None of the cases relied on by respondent involves facts comparable to the facts involved in the instant case. In the Lurkins case, supra, we pointed out that Rule 1(b), Tax Court Rules of Practice, as then in effect, clearly provided that all mail should be sent to the Court, addressed to it at “Box 70, Washington, D.C. 20044,” as well as the fact that the deficiency notice to which the petition was addressed clearly stated that in order to contest the determination made in the notice a petition must be filed with “The Tax Court of the United States.” In footnotes in that case, we pointed out that the taxpayer to whom the notice was addressed was an attorney who was sufficiently familiar with the procedures of this Court to know the postal zone number of the Court and that the name of this Court had been the “Tax Court of the United States” for 25 years at the time the petition was mailed. The printing of our Rules of January 25,1971, which were amended as of that date, provided in Rule 1(b):
Mailing address. — All mail sent to the Court should be addressed to:
United States Tax Court
Box 70
Washington, D.C. 20044
Other addresses where the Court may be in session should never be used in addressing mail to the Court or to its Clerk.
This Rule was the same as that contained in Rule 1(b) in effect as of 1968 when the opinion in the Lurkins case, supra, was filed except that effect was given to the change of the name of the Court in 1969 from Tax Court of the United States to United States Tax Court. The address of the United States Tax Court at Box 70, Washington, D.C. 20044, had been shown for many years prior to 1968 in the Rules of this Court. As of January 1,1974, a substantial revision was made in the Rules of Practice and Procedure before this Court. Rule 22 of the new Rules with respect to filing of pleadings with the Tax Court provides: “Any pleadings or other papers to be filed with the Court must be filed with the Clerk in Washington, D.C., duringlbusiness|hours.”3lThis same provision is contained in Rule 22 in the September 2,1975, printing of the new Rules. The only address given in the new Rules for the Clerk of the Court, with whom papers are to be filed, is Washington, D.C.
Respondent points out that in the notice of deficiency the petitioner was informed that the deficiencies as determined would be assessed unless within 90 days the taxpayer filed a petition for redetermination with the “United States Tax Court, 400 Second Street, N.W., Washington, D.C. 20217.” Respondent argues that this was sufficient notice to petitioner of the complete address of the United States Tax Court to warrant the conclusion that the envelope in which the petition in this case was mailed was not properly addressed.

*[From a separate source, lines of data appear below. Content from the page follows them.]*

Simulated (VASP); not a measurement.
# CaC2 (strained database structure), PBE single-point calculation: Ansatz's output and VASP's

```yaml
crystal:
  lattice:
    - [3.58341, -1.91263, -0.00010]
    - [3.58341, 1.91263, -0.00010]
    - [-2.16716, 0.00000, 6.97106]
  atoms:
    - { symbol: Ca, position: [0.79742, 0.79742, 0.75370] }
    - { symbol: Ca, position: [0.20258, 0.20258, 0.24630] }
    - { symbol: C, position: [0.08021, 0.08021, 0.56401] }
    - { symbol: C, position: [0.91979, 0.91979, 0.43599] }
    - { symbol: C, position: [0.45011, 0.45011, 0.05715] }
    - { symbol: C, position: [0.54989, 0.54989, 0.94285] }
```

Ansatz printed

The information given in the deficiency notice must be considered in conjunction with the fact that our Rule 1(b) entitled “Mailing address” for many years prior to January 1, 1974, stated the mailing address of the Court merely as “Box 70, Washington, D.C. 20044.” Rule 1(a) which immediately preceded Rule 1(b) contained a statement of where the “office of the United States Tax Court” was located, giving the room number of the Clerk. In light of the fact that the Rules in effect when the petition in this case was mailed stated no mailing address for the Court and at that time the Court’s offices had been located at its new address of 400 Second Street, N.W., Washington, D.C., for a little less than 1 year, we conclude that a reasonable interpretation of the words “properly addressed” in section 7502(a)(2)(B) is that the envelope in which the petition in this case was enclosed was properly addressed. We are not here confronted with the facts which lead to our conclusion in the Lurkins case. There our current Rules specifically provided that petitions be filed with the “Clerk of the Tax Court of the United States” and set forth the mailing address of the Clerk of the Tax Court with whom petitions and other pleadings should be filed. This provision had been in our Rules for almost 25 years at the time the petition in the Lurkins case was mailed. The Rule in effect when the petition in the present case was mailed gave no mailing address for the Clerk of the Tax Court with whom pleadings should be filed other than “Washington, D.C.” The petition in this case was addressed to the Clerk of the United States Tax Court, Washington, D.C., plus some other parts to the address. The other cases relied on by respondent involve factual situations clearly distinguishable from the facts herein.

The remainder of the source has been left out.